List<T> is not equal to List<T>?

Question

Have a look at this simple example of Java generics:

class List<T> {
    T head;
    List<T> next;
}

class A<T> {
    List<T> l;

    public <T> int length() {
        List<T> l = this.l;
        int c = 1;
        while (l.next != null) {
            c++;
            l = l.next;
        }
        return c;
    }

    public static void main(String[] args) {
        A<Integer> a = new A<Integer>();
        a.l = new List<Integer>();
        a.l.head = 123;
        a.l.next = new List<Integer>();
        a.l.next.head = 432;
        System.out.println("list length: " + a.length());
    }
}

It gets an error compiling, claiming that the types are incompatible, yet claiming that the two variables are the same type:

$ javac A.java && java A
A.java:10: incompatible types
found   : List<T>
required: List<T>
        List<T> l = this.l;
                        ^
1 error

If I change the first line of length() to List<T> l = (List<T>)(Object)this.l;, it works. Why?

Answer 1

You've declared a generic method inside a generic class with this line:

public <T> int length() {

This <T> is different than your class's <T>. According to the JLS Section 6.3:

The scope of a class's type parameter (§8.1.2) is the type parameter section of the class declaration, the type parameter section of any superclass or superinterface of the class declaration, and the class body.

You don't need to re-declare <T> on your method; the class's type parameter is already in scope.

To use your class's generic type parameter <T>, have your method not declare another <T> and simply use your class's <T>:

public int length() {

To understand why your casting works:

List<T> l = (List<T>)(Object)this.l;

You can cast any object to Object. Then you are casting the result to List<T>. You can always cast it to anything you want; Java will simply throw a ClassCastException at runtime if it wasn't really a List at runtime. But the compiler will also give a warning that it uses unchecked or unsafe operations, because it can't guarantee that this <T> is the original <T>.

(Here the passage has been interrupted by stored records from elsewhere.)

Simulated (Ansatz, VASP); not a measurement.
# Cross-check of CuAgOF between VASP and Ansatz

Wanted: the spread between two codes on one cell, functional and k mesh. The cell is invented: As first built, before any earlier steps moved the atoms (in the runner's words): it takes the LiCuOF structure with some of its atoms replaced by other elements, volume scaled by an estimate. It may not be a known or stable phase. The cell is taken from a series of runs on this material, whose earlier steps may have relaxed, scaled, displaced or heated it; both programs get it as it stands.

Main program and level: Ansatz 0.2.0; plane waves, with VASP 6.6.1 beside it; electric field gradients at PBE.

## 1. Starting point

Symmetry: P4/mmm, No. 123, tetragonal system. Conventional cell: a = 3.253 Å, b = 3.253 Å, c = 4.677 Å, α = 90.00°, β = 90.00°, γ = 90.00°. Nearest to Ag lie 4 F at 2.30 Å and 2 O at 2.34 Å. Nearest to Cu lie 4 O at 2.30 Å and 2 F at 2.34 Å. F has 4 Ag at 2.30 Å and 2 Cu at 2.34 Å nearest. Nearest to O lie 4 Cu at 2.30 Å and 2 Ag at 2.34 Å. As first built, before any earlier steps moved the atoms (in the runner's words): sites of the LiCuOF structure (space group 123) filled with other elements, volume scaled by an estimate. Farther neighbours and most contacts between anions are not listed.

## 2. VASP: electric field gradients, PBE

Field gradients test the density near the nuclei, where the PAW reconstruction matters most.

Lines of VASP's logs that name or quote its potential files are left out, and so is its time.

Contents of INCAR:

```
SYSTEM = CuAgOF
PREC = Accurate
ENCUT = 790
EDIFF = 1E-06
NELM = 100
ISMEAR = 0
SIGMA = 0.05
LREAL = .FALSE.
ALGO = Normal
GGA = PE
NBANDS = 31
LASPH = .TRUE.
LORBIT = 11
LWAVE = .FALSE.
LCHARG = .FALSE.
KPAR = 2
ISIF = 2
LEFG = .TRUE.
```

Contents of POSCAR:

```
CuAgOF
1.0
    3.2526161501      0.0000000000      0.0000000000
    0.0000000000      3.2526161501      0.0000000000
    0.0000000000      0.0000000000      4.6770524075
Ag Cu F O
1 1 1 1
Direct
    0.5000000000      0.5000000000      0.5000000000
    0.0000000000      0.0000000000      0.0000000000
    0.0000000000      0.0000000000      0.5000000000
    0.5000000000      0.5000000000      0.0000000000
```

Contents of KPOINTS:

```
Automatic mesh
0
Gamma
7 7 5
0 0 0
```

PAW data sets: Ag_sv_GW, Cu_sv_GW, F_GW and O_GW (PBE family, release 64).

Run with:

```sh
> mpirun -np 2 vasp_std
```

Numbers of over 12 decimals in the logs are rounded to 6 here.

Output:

To illustrate the difference between <T>s, you can use <U> as the generic type parameter for the method and get the same results:

public <U> int length() {
    List<U> l = (List<U>)(Object)this.l;

This compiles with the same type safety warning.

If you really know that type safety can be guaranteed, you can use @SuppressWarnings("unchecked") to annotate your method. But here, I'd still go with removing the generic type parameter from the method entirely, and using the class's type parameter.